JOPLIN, Mo. —
Stephanie Shadwick, of Springfield, wanted to help the people of Joplin repair the mile-wide scar left by the EF-5 tornado on May 22, but she was not sure how.
An intern architect at Butler, Rosenbury & Partners in Springfield, Shadwick is participating in a design charrette to put ideas on paper so that Joplin residents can visualize what the city could look like. It is her way of reaching out.
“As an architect, we have a responsibility to help communities we live in, and with Springfield so close, we really felt like it was within our community reach,” Shadwick said.
She is one of about 50 people from the American Institute of Architects’ Central States Region who came to Joplin to work with the Citizens Advisory Recovery Team to put ideas on paper. The sessions started Thursday and will conclude today.

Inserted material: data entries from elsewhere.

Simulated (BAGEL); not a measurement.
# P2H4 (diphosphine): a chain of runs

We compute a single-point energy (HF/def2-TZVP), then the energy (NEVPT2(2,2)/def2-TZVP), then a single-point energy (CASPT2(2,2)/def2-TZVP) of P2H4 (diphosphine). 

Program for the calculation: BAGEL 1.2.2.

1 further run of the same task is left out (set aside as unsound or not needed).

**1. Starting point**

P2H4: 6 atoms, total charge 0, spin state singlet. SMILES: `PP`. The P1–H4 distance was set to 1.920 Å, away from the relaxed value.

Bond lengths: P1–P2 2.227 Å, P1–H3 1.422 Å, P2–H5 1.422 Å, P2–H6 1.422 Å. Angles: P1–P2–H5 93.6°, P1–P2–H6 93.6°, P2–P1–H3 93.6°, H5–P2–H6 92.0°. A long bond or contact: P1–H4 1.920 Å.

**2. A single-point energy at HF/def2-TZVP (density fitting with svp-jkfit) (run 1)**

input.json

The recovery team is made up of representatives of the business community, officials from the cities of Joplin and Duquesne, personnel from the Federal Emergency Management Agency, and others who have been invited to offer input into how Joplin should be redeveloped. The team will present the ideas to the Joplin City Council and city administration.
Brandon Dake, with Dake/Wells Architecture in Springfield, organized the AIA effort. He said a number of professionals including landscape architects, engineers, interior designers and urban planners from the central states chapter, which takes in Missouri, Kansas, Oklahoma, Nebraska and Iowa, are participating.
Students of the professions have joined the effort, too. Nine from the University of Missouri-Kansas City’s department of architecture are participating, said Gunnar Hand, their instructor. He said the opportunity to help plan the recovery from such a large-scale disaster is a natural fit for his students.
Dake said the group is hashing out ideas in the recovery team’s four categories of goals for redevelopment.
“We’re trying to flesh them out and turn them into graphics,” he said, with the intent of getting feedback today from the public on what ideas residents think would work. It’s an exercise that was used to help rebuild Greensburg, Kan., after a devastating tornado raked most of that town away in 2007.
The four categories of redevelopment the team has explored and sought public input on are infrastructure and environment, housing and neighborhoods, schools and community facilities, and economic development.
A charrette is defined as a collaborative effort to gather input and ideas in a problem-solving way, bringing residents, stakeholders and government officials together to explore possibilities. Participants were encouraged to think big and creatively.
“I’ve never built a house, and now we’re building a community,” said Kim Cox, a member of the recovery team. She said the architects are donating their time, talent and equipment to give Joplin ideas on how to re-create the third of the city that was destroyed by the tornado.
Dake said the value of the services that go into the collaboration plus the costs that AIA and its members are paying to come to Joplin amounts to about $375,000.
“It’s kind of overwhelming and humbling,” Cox said of the effort. She said the group members started Thursday with a tour of Joplin. They took in the damage, scoped out the terrain, and viewed the variety and types of buildings and structures that already exist.
“They’ve managed to pick up on our feeling of hometown, and they’re incorporating that,” Cox said.
The public is invited today to see the drawings that result from the charrette and to give input or critique the suggestions.
“We’re not proposing what Joplin will look like, but we’re proposing what Joplin could look like,” Dake said.
Public input
THE SESSION WILL CONTINUE, starting at 8 a.m. today, in the basement of Forest Park Baptist Church, Seventh Street and Range Line Road. The drawings will be on display from 4 to 6 p.m.